I don't really mean to be hard on the book. Despite somewhat stilted prose even for 1946, it has some original fantasy ideas, and a memorably twisty ending. It's both escapist and consoling, and may have struck the right note for immediate postwar America. And it's no more torpid in plot than many a latter-day Medalist. But reading it was a professional chore for this Newbery completist.
Miss Hickory is a doll – a rustic New England affair of apple twigs, roughly clothed, with a hickory nut for a head. She lives in a doll's house made by a neighbor boy, but her owner has left her behind in a move. (Abandoned habitats, recalling Robert Frost's poem "Directive," are a pervasive theme in the novel.) Miss Hickory charges about her little-people, animal-and-toy fantasy landscape with the surplus energies of a stereotypical spinster. And here's where the datedness of the novel becomes apparent. By creating Miss Hickory in a stylized image of an old maid, nostalgic and tendentious even for the 1940s, Bailey ensures that she will be almost unintelligible to children of a few decades later.
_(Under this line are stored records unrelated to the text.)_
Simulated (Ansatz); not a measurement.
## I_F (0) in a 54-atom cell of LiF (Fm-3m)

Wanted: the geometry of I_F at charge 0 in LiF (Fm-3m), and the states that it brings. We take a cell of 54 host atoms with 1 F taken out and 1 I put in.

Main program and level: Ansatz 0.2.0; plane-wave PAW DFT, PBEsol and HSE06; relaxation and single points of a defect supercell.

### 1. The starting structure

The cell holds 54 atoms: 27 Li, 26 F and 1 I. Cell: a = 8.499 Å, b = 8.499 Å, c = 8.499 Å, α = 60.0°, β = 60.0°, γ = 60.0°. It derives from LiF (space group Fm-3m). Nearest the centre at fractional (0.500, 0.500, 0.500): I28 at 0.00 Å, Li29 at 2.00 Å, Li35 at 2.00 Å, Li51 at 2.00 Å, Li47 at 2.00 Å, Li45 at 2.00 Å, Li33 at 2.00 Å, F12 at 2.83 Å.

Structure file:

For example, there's a character in the book called "Cock" (and wouldn't that go over nicely with 2010s children's editors?) He is an overbearing, semi-abusive pheasant husband to Hen. Like the hens in Elizabeth Bishop's poem "Roosters" who lead "lives of being courted and despised," the hen-pheasants are alternately ignored and pecked at by their spouses. So Miss Hickory organizes the hen-pheasant community into a Ladies' Aid Society, teaching them sewing and self-entertainment. This gets the girls through the winter, and then we observe the big payoff for their patience:
"Cock-Pheasant and the other men have come to collect their wives," Crow explained. "They want help in making new-nests in the brush pile over in the woods; and you'll see, every one of the girls will forgive and forget now that mating time has come."It's possible that Bailey's ethology is correct here; for all I know, pheasants are a patriarchal lot, and pheasant feminism may be a contradiction in terms. Much of Miss Hickory is taken up with observing the ways of animals in anthropomorphized, but at the same time species-centered, ways. (So Squirrel, a major character, can talk, but all he ever talks about is finding, hiding, forgetting, and eating nuts.) But the eternal question presents itself: even if you're telling it like it is, why are you telling it at all? The subservient return of the hen-pheasants at their husbands' heels is a moment of great triumph for the natural order of things in Miss Hickory, lovingly detailed. And there's no indication that humans, too, wouldn't be happiest with such arrangements.
Sure enough, Crow was right. As each brilliant cock-pheasant left the entrance to the Ladies' Aid Society, at a spaced distance behind him walked a small drab hen, silent as was befitting, but her heart bursting with happiness. (81-82)
The twist ending is hard to forget, and I'll spoil it here because you don't really want to read all the way through Miss Hickory to get there anyway. Squirrel gets so hungry toward the end of winter that he can't resist eating Miss Hickory's head, whereupon her thoughts dissolve as she is digested, in a scene worthier of Anna Karenina dying on the tracks, or perhaps Hermann Broch's Death of Virgil, than a light-hearted children's fantasy. Miss Hickory's decapitated twig-body then staggers around for a while, eventually climbing an apple tree – and grafting itself onto an upper branch, where, its consciousness now diffused, it blooms with apple blossoms the next spring. The extinction of Miss Hickory has a Charlotte's-Web quality to it, a death-and-rebirth theme that speaks to the sublime. But much of what precedes this ending is somewhat ridiculous.
Bailey, Carolyn Sherwin. Miss Hickory. Lithographs by Ruth Chrisman Gannett. 1946. New York: Viking [Penguin], n.d.